Every disk operation should receive a deterministic operation id. The simulator can then order pending work by:

  1. ready_at simulated timestamp.
  2. Operation id.

That ordering avoids pointer addresses, hash-map iteration order, and host scheduling as tie breakers.

Implemented operation concepts:

  • File identity: logical path-like names ([]const u8) scoped to the simulated disk. These are not host paths and must not read host filesystem state. Trace output writes them through recordFields text escaping.
  • Offset and length: integer byte ranges.
  • Sector size: a configured simulation parameter, defaulting to 4096 bytes.
  • Completed operation: result delivered to user code after deterministic synchronous latency.
  • Runtime fault profile: DiskFaultOptions controls read errors, write errors, corrupt reads, lost pending writes, torn pending writes, and reordered pending writes with validated BuggifyRate values.
  • Scripted sector corruption: harness code can mark one logical path/sector as corrupt with corruptSector.
  • Pending writes: successful writes are visible to later reads immediately, but they are not durable until sync.
  • Crash window: crash processes pending writes, then marks the disk down until restart.

The Phase 1 implementation should start synchronous from the user's perspective: a write or read may advance simulated time internally and then return. The model can still assign operation ids and latency so traces match the future scheduler shape. A later async scheduler can split submit/complete without changing trace ordering.

The backing implementation should be an in-memory durable model. Production adapters may later route the same narrow API to host filesystem calls, but the simulator itself should not depend on the host filesystem for data, metadata, ordering, or failure behavior.

Faults

Initial faults are small and explicit:

  • Latency: operation completes at a deterministic future timestamp.
  • IO error: read/write returns a simulated disk error.
  • Corruption: read returns bytes that differ from the durable model.
  • Scripted corruption: a specific logical sector is marked corrupt by the harness.
  • Torn write: a crash leaves only part of a write durable.
  • Lost pending write: a crash drops an acknowledged-pending write before it becomes durable.

Later faults can include misdirected writes, stale reads, byte-level corruption, reordered flushes, and more specific media behavior, but only after the basic model is traceable and tested. Misdirected writes should be a named fault type rather than being collapsed into generic corruption, because they test whether user code validates record identity and location.

Recoverability

Fault injection needs budgets. A simulator that can corrupt every copy of truth in one seed is not useful unless the test explicitly asked for a destructive profile.

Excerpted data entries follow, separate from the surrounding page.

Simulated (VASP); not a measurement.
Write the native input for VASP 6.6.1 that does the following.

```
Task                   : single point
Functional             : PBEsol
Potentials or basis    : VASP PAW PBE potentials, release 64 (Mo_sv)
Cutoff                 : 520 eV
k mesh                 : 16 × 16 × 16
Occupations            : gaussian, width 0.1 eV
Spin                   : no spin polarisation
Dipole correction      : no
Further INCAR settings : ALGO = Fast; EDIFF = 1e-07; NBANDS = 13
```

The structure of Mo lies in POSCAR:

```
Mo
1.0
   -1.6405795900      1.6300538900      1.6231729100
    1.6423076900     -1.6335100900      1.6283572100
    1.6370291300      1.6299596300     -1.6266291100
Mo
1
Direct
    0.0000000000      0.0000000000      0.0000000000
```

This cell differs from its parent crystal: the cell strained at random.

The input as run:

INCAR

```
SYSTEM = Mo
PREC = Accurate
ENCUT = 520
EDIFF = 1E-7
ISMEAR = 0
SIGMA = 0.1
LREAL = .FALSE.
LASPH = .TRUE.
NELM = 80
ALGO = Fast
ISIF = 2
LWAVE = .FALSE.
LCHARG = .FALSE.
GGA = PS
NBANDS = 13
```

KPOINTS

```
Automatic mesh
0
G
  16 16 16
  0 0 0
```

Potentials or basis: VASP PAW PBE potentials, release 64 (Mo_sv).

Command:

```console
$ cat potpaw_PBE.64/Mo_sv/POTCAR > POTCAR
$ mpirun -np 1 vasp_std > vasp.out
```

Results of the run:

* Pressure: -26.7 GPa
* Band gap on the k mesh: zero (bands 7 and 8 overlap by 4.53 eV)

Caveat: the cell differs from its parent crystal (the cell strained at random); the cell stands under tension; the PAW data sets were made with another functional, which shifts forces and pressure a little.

The first profiles should be conservative:

  • Single-node default: at most one destructive disk fault per recovery window.
  • Single-node aggressive: allow repeated failures, but keep them traceable.
  • Replicated default: allow per-replica faults only while at least one quorum path remains recoverable.
  • Destructive: no recoverability guard, intended for negative tests.

The exact recovery-window API is undecided. Users may need to declare durable regions, replicas, checkpoints, or commit points before Marionette can enforce strong budgets.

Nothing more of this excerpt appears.